Antitrust is the new economy- Richard A. Posner
Way back in 19th century there were several big giant businesses which were
known as
trusts. These trusts used to control the whole section of the economy
like railroads, sugar, coal, steel etc. Two of the most famous trusts at that
time were the U.S. Steel and Standard Oil.
They were monopolies which controlled
the supply of their products to maintain the price. The trust first appeared in
US railroads where the capital requirement of railroad construction precluded
competition services in then scarcely settled territories. This trust allowed
the railroads to discriminate on rates imposed and services provided to
consumers and businesses and to destroy the potential competitor.[i]
Due to the
formation of these controlled several markets, the vast number of citizens
become sufficiently aware and publicly concerned about the negative impact of
these trusts. So, between 1888 and 1890, thirteen states and the federal
government enacted antitrust legislation criminalizing combinations among
competitors intended to control the prices in the marketplace.[ii]
In 1898, Then President of United States William McKinley launched the
trust-busting era when he appointed several senators to the U.S. Industrial
Commission. Later, the Industrial Commission's report to President Theodore
Roosevelt laid the foundation for attacks on trusts and
malefactors of great wealth.[iii]
The Sherman Act[iv] is the United States' oldest antitrust law. It was passed in
1890. It made it illegal for the competitors to make an agreement with each
other that would limit competition for them.

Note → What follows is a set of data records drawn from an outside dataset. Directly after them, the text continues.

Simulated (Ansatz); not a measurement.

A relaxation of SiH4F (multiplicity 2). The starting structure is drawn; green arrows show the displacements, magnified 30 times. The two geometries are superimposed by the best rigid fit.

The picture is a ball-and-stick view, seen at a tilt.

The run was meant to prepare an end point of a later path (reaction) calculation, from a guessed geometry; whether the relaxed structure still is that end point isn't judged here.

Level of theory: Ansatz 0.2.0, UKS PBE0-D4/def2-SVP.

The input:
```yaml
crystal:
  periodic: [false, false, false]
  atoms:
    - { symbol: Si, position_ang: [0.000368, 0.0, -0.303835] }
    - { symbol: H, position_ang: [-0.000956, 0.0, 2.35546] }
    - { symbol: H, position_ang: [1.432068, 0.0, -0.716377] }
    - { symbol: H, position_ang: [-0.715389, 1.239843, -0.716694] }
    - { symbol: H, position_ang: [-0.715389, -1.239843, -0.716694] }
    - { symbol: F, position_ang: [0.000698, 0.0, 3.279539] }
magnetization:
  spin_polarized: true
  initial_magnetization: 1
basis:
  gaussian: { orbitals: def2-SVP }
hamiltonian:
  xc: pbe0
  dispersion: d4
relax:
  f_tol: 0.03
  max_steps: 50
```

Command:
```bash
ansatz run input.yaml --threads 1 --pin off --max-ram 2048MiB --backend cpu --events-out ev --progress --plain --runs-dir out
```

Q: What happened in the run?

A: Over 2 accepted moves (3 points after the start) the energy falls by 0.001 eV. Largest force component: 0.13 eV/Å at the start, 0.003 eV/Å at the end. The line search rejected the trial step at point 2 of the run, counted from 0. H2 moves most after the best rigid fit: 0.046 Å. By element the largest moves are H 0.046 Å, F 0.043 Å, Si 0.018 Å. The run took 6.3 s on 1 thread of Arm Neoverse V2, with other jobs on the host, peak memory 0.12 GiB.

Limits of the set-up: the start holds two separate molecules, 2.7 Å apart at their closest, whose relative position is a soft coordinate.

This Act also made it illegal for a
business to be a monopoly if the company is cheating or not competing fairly. In
1914, the Clayton Act was passed to further tap on the antitrust practices such
as merger to control the prices and production. The Clayton Act tried to protect
the consumers by stopping mergers or acquisitions that are likely to stifle
competition.
Along with the Clayton Act, the Congress also created a new federal
agency to watch out for unfair business practices and gave Federal Trade
Commission the authority to investigate and stop unfair methods of competition
and deceptive practices by enacting Federal Trade Commission (FTC) Act. Today
FTC's Bureau of Competition and Department of Justice's Antitrust Division
enforces these three-core federal antitrust laws.[v]
However, the approach towards the antitrust law in united states and the whole
world has seen a major shift from initially being an approach that checks the
economic structure to approach which is now more concerned about the consumer
welfare. The latter approach was brought and popularized by the Chicago school.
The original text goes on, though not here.